A friend of mine wrote this as his Facebook status not too long ago. He lives far away in a tropical paradise, and believe it or not… we’ve only met once. But sometimes, it only takes just one meeting to make a life long impression on someone. This friend definitely did.
My friend has a beautiful daughter named Celia. Celia and Willy met about four years ago at a barbecue, and there was an instant connection between the two of them. I remember that they didn’t say a whole lot to each other, but they didn’t have to. They showed their friendship through actions and giggles, and when it was time to say goodbye, the embraced like they had known each other forever.
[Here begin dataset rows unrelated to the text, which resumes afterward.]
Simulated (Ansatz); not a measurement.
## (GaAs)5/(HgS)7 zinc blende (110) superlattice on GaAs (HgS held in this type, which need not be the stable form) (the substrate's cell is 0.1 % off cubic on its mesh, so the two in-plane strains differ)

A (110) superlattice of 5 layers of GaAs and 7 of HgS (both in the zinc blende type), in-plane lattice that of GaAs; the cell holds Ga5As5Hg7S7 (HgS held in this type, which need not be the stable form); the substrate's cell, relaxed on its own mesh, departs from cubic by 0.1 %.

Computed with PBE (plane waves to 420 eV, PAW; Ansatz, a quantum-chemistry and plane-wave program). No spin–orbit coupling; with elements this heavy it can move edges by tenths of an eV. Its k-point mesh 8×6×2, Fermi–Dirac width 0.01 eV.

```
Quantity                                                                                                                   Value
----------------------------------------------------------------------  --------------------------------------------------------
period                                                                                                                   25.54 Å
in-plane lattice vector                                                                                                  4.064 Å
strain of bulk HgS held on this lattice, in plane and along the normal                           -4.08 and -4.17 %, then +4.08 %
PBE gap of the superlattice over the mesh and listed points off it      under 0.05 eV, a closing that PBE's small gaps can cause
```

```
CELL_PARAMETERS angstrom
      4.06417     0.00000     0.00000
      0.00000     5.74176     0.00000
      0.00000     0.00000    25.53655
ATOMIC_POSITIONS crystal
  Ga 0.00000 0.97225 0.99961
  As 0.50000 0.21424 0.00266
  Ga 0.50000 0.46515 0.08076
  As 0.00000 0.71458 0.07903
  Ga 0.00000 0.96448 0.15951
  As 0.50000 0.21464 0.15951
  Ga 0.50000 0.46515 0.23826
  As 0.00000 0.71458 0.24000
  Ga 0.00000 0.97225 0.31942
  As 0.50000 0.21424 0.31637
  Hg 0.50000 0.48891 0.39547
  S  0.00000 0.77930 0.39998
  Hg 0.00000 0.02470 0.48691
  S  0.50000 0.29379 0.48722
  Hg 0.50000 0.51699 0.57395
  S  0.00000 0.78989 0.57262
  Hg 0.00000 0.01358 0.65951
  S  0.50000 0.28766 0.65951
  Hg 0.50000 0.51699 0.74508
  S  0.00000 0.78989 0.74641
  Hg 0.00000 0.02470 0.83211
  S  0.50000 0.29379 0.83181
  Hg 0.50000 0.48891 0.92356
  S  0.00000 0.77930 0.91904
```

Fast forward four and a half years later. Celia’s dad had this to say:
“It can be really intense. Frustrating.
Dropping Celia off at school, I say hi to her aide, kneel down, kiss and hug her. Sending her off into someone else’s care for 7 hours. She looks at me, direct eye contact. Her eyes are sad. She hugs me and says don’t go. For anyone that knows autism, this is huge! To be expressive emotionally. It’s one of Celias gifts. However she still can’t verbally tell me why. What she needs. Is something going on? My worst fears kick in. The inner voice. Is something wrong? Is a kid messing with her? A mean teacher? Worse? My heart swells. I want to just take her home. I want her to use words to tell me…. What? But she can’t. What’s going on in there? When I was a kid her age someone told me the world was going to end and I would be thrown into a pit of hell fire if I didn’t “convert”. I shattered. For weeks I was a mess. Lost. I acted up and my family had no idea what was going on. Finally, thanks to the loving awareness and encouragement of my mom, I told her. She hugged me and told me it was going to be ok. The healing began, although the ordeal haunted me for years to come. It makes me wonder,… What is frightening my daughter? What emotions, feelings, fears are holding her back? I was able to communicate to my mom and she was able to help me. What is Celia not able to tell me??? What am I missing?? If I could get one super power it would be the ability to read her mind. Only hers, I don’t want to know what’s in everyone else’s head. Just hers. Day by day we take small but significant steps. Day by day I pray her world opens up to us.
I pray for the same things too. I pray that my boy feels brave enough to come out of his world and open up to me. If only for a few seconds. I pray that my boy’s anxiety lessons, and allows him to experience more of what life has to offer. And I also pray that with more language, comes more understanding (expressively and receptively).
Thank you my friend for sharing Celia with us. Your small steps will become bigger and bigger with time, and she will open up to you one day, quite possibly when you least expect it.